Why is Coffee Roasted?
Roasting is both science and art. It involves careful application of heat to coffee beans to turn the raw ‘green’ coffee beans into the brown coffee beans we all consume daily. The raw green coffee beans are fleshy fruit-like substances which possess none of the characteristics of the roasted bean, neither the aroma nor the taste.
These green beans are constituted of more than a thousand substances out of which less than fifty are only needed in the coffee as we use it. The idea behind roasting is to do away with the unwanted substances while concentrating the useful ones to bring out the aroma and flavor locked inside the green beans.
Roasting releases aromatic substance, reduce the weight of the raw beans as the moisture has been roasted out, increases their size, makes them crunchy and causes a change in color, varying from light brown to dark.

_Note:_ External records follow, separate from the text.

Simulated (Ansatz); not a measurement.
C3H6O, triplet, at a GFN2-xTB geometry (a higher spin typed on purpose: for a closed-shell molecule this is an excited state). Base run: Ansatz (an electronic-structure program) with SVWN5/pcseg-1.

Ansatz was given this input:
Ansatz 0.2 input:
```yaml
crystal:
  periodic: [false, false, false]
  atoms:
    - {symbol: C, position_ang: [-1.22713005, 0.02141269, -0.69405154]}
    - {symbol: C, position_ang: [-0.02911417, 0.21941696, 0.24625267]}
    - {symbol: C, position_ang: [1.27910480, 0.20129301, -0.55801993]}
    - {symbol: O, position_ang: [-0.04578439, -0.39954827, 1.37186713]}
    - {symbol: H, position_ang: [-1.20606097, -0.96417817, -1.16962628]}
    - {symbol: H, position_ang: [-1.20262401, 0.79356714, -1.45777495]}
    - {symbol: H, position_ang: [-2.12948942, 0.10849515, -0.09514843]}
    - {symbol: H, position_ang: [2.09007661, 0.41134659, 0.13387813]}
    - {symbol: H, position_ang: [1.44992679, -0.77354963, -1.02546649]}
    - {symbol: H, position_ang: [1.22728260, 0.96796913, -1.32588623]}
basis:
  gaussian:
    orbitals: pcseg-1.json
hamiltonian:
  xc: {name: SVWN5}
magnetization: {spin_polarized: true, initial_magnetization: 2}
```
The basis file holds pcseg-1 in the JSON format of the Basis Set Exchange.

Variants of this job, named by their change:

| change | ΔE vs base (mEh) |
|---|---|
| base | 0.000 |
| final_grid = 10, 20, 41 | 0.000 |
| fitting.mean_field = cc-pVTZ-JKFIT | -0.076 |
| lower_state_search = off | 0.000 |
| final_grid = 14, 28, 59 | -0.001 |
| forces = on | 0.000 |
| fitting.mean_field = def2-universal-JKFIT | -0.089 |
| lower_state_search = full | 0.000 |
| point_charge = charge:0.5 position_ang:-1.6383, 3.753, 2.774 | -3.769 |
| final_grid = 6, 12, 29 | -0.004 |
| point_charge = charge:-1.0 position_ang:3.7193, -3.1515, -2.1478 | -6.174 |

Coffee is preserved it its raw form, as the green beans to prevent any loss of flavor or aroma. Once roasted, they need to be consumed within sometime as roasted beans gradually tend to lose their fresh taste.
The Two Methods of Roasting
The two most commonly used methods for roasting are drum roasting and hot air roasting.
Drum Roasting:
Drum Roasting is usually performed at a smaller scale as compared to Hot Air roasting. It involves exposing small batches of coffee to a temperature of 230 degrees for about 12 minutes. Slow roasting eliminates all the acidic flavors from the beans.
Hot Air Roasting:
Since Drum roasting demands more time and the output is pretty less to meet the needs of coffee all over the world, the coffee industry resorts to the Hot Air Roasting method, also known as industrial roasting.
During this, a large batch of coffee is heated at extremely high temperatures in a current of hot air for about three minutes. However, industrially roasted beans turn out to be more acidic in taste.
The Four Types of Roasted Coffee Beans
The color of the roasted beans depends on the level to which the beans have been exposed to high temperatures. The choice of roasted beans is often a geographical and national one. The acidic flavor of a roast tends to diminish as we move from light to dark. Depending on the color, roasted beans fall into the following four categories:
Light Roasts
When coffee beans are heated enough so that their internal temperature is at 205 degrees, the ‘first crack’ occurs, which is a popping sound that is produced as each bean expands. The chemical reactions that take place inside the green beans release carbon dioxide as well as water vapor that results in the expansion.
Light roasts mean that the beans have not been heated after the first crack. These light brown roasts are used to make milder varieties of coffee. They taste like toasted grain and have the highest concentration of acidic flavors. These also tend to retain a greater amount of caffeine as compared to the other varieties. Since they are not heated for long, no oil gets drawn through their surface.
Medium Roasts
The medium roasts get heated a bit more than the light ones so that their internal temperature is somewhere between 210 and 220 degrees. That means they are heated till the end of the first crack but before the second crack. It has a nutty, cocoa-like malty character.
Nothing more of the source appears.